Tuesday, April 8, 2008

On Shane Claiborne

I'm racing through Claiborne's Irresistible Revolution (note, I'm not making it so quickly through John Goldingay's Israel's Theology, and for the record, I'm also rereading The Shipping News and some Flannery O'Connor short stories, so as not to shortchange the fiction world.)

I want to get back in future posts to Claiborne's book itself, but today I am wondering why I feel defensive about Shane Claiborne. I applaud, I approve, I'm with love with what he's doing in living in friendship with the poor in the Simple Way community in Philadephia.
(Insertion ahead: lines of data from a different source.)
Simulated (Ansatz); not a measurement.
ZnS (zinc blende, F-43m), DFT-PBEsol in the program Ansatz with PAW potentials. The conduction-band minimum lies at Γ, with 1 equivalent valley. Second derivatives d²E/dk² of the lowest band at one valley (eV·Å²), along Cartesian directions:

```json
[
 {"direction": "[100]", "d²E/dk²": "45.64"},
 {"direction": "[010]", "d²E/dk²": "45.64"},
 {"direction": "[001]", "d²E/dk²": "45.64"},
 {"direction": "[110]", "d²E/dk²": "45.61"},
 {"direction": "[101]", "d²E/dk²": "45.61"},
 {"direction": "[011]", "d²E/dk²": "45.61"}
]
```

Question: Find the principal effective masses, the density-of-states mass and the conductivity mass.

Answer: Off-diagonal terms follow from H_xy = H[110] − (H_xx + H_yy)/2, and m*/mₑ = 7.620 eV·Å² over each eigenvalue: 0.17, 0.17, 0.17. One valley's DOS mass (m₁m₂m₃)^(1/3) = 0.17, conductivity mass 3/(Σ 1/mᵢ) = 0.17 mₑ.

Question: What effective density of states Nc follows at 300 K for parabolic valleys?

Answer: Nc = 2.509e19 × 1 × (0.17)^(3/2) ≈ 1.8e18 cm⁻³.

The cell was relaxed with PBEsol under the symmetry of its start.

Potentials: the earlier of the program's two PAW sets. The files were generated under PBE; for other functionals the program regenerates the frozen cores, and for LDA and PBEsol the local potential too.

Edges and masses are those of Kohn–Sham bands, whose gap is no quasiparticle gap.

Yet I find myself thinking, but but but but ... He can do it because he started so young, because he "got it" so young. He was working with Mother Teresa in Calcutta as a college student while I was wandering around cluelessly. When I "got it," I was already on the path of the suburban, materialist life. I also find myself thinking, but, but, but ... Shane is apparently an extrovert. I'm an introvert. I love people, but derive my energy from being alone. Shane, at least as he portrays himself, seems to thrive when he's around people. So, I think, it's easier for him to be out there, tending the dying in India or dancing in the park with the poor kids of Philadelphia.

All my thoughts are true: A person who "gets it" later than life is going to have a harder time living the faith with the transparent purity of a Claiborne. A person who is more introverted is going to be a somewhat different part of the body of Christ.

Claiborne follows the Way, as he calls it, so classically, so purely, so as we --or I --want the script to look that one wonders: Why am I not doing that? Obviously that's the question he wants to raise in people's mind.

What the book needs to become, at least for me, is an encouragement to throw out all the scripts, even THAT script. A script is often about trying to work things out from the outside in, whereas as the unique (and I use that word deliberately) script for each of our lives grows from the inside out. A script is about getting to right place on the stage to meet God: but God meets us where we are (even if sometimes where we are is moving to a new place, physically or otherwise). So my question to myself --and others-- is how do we take the message of living into a new culture that's healthier and more compassionate than the dominant culture and work it out from where we are?

1 comment:

Anonymous said...

I'm a big Claiborne fan as well, I'm working on his new book and am really enjoying it. It's similar to McLaren's Secret Message of Jesus only better.